Some of my favorite recipes are printed on the packages of items I have purchased.

It only makes sense that the recipe should be good;  the manufacturer of the item that you purchased wants to give you a good reason to buy the product.  They don't want to give you a nasty recipe that makes you gag.......chances would  be good that as I'm gagging I'm thinking, "never buying this again!"

Of all the recipes I've taken off of packages, my all-time favorite is New York Cheesecake from Philadelphia Cream Cheese.

I've been making cheesecake using this recipe for almost 20 years.  After all these years, you can still find it printed on the package.  It's printed on the multi-packs sold at warehouse clubs.  It makes sense that it would be printed on the multi-packs because you need five 8-oz packages to make this cheesecake.  Yes, 40 ounces of cheese.  It's not for sissies, that's for sure.

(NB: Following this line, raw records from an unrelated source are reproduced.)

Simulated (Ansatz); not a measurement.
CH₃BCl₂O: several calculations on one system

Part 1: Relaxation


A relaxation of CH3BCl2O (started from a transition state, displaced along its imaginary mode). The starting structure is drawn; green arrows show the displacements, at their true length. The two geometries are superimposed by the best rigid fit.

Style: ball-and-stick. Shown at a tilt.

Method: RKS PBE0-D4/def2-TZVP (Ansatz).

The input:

Philadelphia New York Cheesecake
  • 1 cup graham cracker crumbs
  • 3 tablespoons butter, melted
  • 3 tablespoons sugar
  • 5 (8 oz.) packages cream cheese, softened
  • 1 cup sugar
  • 3 tablespoons flour
  • 1 tablespoon vanilla
  • 1 cup sour cream
  • 4 eggs
  • 1 (19 oz) can pie filling (pick your favorite!)
Preheat oven to 325 degrees (for silver 9-inch spring form pan.  Heat to 300 degrees for dark non-stick spring form pan).

Mix graham cracker crumbs, sugar and melted butter.

The mixture will be dry.  Don't worry.

Press mixture into the bottom of your 9-inch spring form pan.  I use the back of a spoon to press it evenly into the pan.

Bake the crust for 10 minutes.

While the crust bakes, beat the softened cream cheese, sugar, flour and vanilla in a large bowl with electric mixer on medium speed.

Add the sour cream and mix well.

Add eggs, one at a time, mixing on low speed after each addition until just blended.

The low speed is important; you don't want to whip the eggs and add extra air which will make your cheesecake puff and crack.

My cheesecake cracks anyway.  I don't know why.

One more tip:  crack your eggs into a cup or small bowl and then add them to the batter.  Once upon a time, I used to crack my eggs directly into the mixing bowl.  Then one time, the whole egg slipped out of my hand and into the mixing bowl.  While the mixer was mixing.  And it proceeded to mix the egg, shell and all, into the batter.

Since then, I've taken the precaution of making sure the egg was cracked and shell-free before adding it to the mixing bowl.

For the record, I threw away the batter with the egg shell in it.  I don't think I could have explained the crunchiness.

By now, your graham cracker crust should be just about finished baking.  Take your creamy batter.....

And pour it over the crust.

Bake for one hour and 10 minutes.  The middle should be almost set, but still kind of jiggly.

Run a knife around the edges, to loosen it from the pan.  Allow the cake to cool before refrigerating it;  you should refrigerate it at least 4 hours, but overnight is best.

This cake hasn't cracked yet, but it will.

As usual, it cracked.

But that's okay, the topping will hide a multitude of sins.

Remove the cake from the pan.  Release the hinge on the side of the spring form pan and remove the side.

Then I run a very large knife around the bottom and lift the cake up and place it on a serving platter.

Or in this case, to a Tupperware cake-carrier because I will be transporting it elsewhere.

Open up your can of pie filling.  I am using strawberry for this cake, but I've also used raspberry, cherry, and blueberry.  They all work well!

Spread the topping on the cheesecake.  The crack is no longer a problem!